Performance & precision¶

Native-precision convolution¶

The convolution runs in the native precision of the input data, chosen automatically from the FITS BITPIX:

BITPIX = -32 (float32, the common radio-astronomy case) — transformed in f32, about half the memory traffic and compute of a double-precision transform.
BITPIX = -64 (float64) — transformed in f64, so no precision is lost.

No flags are needed. The Python convolve_rs.smooth() likewise accepts float32 or float64 arrays and returns the same dtype it was given. Earlier releases always computed in f64 (and read everything as f32), so float32 data now convolves roughly 1.5× faster, while genuine float64 cubes are honoured exactly instead of being truncated to f32 on read.

Cube streaming pipeline¶

Cubes are processed channel-by-channel through a bounded streaming pipeline rather than materialising the whole cube in memory:

rayon convolves planes in parallel across all CPU cores.
A single writer thread streams finished planes to disk, because cfitsio is not thread-safe.
A bounded channel between them overlaps convolution with disk I/O and caps peak memory to the in-flight planes, not the whole output cube.

The FFT plans depend only on the image dimensions, so they are built once per cube and shared across every channel instead of being re-planned per channel.

For large cubes the bottleneck is usually FITS I/O (the single writer thread) rather than FFT compute — worth keeping in mind when reasoning about wall-clock.

Profiling and benchmarks¶

Two committed tools measure this (neither is part of the published package):

End-to-end throughput on a synthetic cube:

scripts/profile_cube.sh 2048 2048 64 float32 total   # NX NY NCHAN DTYPE MODE

Microbenchmarks of the convolution itself (image size × precision × clean vs NaN-masked), via criterion:

cargo bench

Indicative single-convolution times (one plane, single-threaded; hardware- and sample-count-dependent — treat as ballpark):

Image	f32 (clean)	f64 (clean)	f32 speedup
512²	4.6 ms	7.0 ms	~1.5×
1024²	22.8 ms	37.2 ms	~1.6×
2048²	126 ms	191 ms	~1.5×
4096²	609 ms	898 ms	~1.5×

The NaN-masked path costs roughly 1.6–1.9× the clean path, because it runs a second FFT pair to propagate the blanking mask.
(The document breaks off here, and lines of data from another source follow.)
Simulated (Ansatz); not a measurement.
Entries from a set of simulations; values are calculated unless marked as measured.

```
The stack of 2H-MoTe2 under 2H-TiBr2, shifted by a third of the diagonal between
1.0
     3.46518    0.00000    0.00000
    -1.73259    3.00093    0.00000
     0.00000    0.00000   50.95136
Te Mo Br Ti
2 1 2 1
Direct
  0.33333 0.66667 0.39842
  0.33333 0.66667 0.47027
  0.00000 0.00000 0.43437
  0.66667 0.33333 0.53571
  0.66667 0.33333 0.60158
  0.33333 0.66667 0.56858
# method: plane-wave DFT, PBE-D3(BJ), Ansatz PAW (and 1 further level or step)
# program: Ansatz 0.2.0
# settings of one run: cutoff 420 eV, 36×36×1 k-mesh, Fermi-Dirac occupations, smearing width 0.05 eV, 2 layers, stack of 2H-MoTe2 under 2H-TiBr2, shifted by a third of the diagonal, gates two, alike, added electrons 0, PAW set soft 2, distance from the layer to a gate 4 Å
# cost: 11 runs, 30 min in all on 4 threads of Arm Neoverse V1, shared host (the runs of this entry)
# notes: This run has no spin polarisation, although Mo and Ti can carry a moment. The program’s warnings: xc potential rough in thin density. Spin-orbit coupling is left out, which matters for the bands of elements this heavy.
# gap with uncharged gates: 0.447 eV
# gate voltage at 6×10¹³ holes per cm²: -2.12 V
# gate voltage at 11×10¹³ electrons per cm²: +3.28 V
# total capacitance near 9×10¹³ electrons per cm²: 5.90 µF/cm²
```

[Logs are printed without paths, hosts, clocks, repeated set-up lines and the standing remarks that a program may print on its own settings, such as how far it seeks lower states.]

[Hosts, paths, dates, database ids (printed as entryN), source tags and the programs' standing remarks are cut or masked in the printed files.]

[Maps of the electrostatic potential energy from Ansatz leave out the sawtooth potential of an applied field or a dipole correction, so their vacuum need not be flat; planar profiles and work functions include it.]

Why there is no GPU acceleration¶

An FFT runs faster on a GPU in a microbenchmark, but that does not speed up a real cube. The work is dominated by FITS I/O: reading planes from disk and writing them back, not the FFT. The FFT is a small share of the total time, and a smaller share the larger the images get. Running it on a GPU also means copying every plane over PCIe, so the end-to-end time barely moves.

The package is therefore CPU-only, with no CUDA toolkit to match or drivers to manage, and it installs the same way everywhere (including Apple Silicon). A GPU backend would only pay off for work that is actually FFT-bound, such as keeping data on the GPU across many operations. Use the profiling tools above to see where the time goes for your data.